June 20, 2005

Imagining Ground Zero

I have really enjoyed reading "Imagining Ground Zero : The Official and Unofficial Proposals for the World Trade Center Site." This book chronicles the actual bureaucracy involved in developing the site, has spreads of all sorts of ideas and plans, and addresses some of the deeper issues at hand in relation to "the skyscraper." The idea of Ground Zero as a "medium" wasl eaped on by all kinds of artists, architects, and citizens. This book attempts to sort out exactly what that means. It also includes chapters explaining the winning proposals, The Freedom Tower and Reflecting Absence. It is difficult for me to understand architecture, but I happen to like Raimund Abraham's unofficial submission which involved 15 modest skyscrapers divided by four slabs marking the sundial times of the plans hitting, and then the building falling. While doing some research on it I found his response to the hysteria...

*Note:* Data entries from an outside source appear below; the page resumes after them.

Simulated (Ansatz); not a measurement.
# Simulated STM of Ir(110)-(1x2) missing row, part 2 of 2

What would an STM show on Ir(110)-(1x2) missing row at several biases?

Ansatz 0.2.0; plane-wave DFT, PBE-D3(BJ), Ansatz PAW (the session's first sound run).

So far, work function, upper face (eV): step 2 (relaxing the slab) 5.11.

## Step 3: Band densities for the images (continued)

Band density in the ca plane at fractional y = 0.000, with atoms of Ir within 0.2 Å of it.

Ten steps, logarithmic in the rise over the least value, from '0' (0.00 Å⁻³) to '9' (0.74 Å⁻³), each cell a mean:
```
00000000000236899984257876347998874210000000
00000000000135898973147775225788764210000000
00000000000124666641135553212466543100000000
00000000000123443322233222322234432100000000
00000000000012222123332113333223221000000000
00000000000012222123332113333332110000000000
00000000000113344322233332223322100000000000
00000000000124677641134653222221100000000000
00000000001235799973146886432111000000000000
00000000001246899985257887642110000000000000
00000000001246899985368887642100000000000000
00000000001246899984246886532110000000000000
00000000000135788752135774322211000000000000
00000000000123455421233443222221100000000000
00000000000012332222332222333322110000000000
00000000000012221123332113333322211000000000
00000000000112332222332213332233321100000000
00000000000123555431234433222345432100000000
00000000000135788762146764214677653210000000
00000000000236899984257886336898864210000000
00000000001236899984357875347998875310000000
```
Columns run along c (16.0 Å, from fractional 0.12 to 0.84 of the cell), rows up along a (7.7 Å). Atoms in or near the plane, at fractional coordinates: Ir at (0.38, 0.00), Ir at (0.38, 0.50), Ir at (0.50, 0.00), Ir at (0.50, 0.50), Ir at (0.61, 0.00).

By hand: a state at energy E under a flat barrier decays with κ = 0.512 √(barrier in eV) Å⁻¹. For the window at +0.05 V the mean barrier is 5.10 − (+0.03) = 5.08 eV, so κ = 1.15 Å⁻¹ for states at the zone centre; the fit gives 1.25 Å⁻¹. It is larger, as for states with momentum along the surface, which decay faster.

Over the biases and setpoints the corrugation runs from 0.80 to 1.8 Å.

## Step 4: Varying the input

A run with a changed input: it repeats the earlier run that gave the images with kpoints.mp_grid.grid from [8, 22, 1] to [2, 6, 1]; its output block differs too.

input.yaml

"Q: I am interested in hearing your critique of the project at Ground Zero, as well as hearing your explanation for the design you proposed.

A: There was no hope from day one that the commercial world would really go for an architectural gesture that would be as radical as the event they claimed 9/11 was. Instead of saying, “Okay, now Mr. Silverstein, let’s get you some architects to build the most efficient commercial buildings there,” they tried to cover their intentions by saying, “Okay, now we need architecture. From day one, the project was a disguised commercial site plan. It is very clear that when the pragmatic force starts to dominate that process, they will do whatever they want and then more or less declare the imprints of the two commercial towers as sacred because of the original event. I think that is blasphemy. It’s a fake… you see thats what I called it at the beginning: the necessity of architecture to celebrate the sacredness; this is just the opposite. Its fake sacredness."

On one hand I agree, yet there is a part of me that is also really attracted to memorial architecture. When I think of the Vietnam memorial, I see a memorial space that seems to really work. It is apolitical, yet gives a sense of the immensity of the event. The scratching of the names seems to really serve peoples' pilgrimage and closure. We deserve the same for Ground Zero.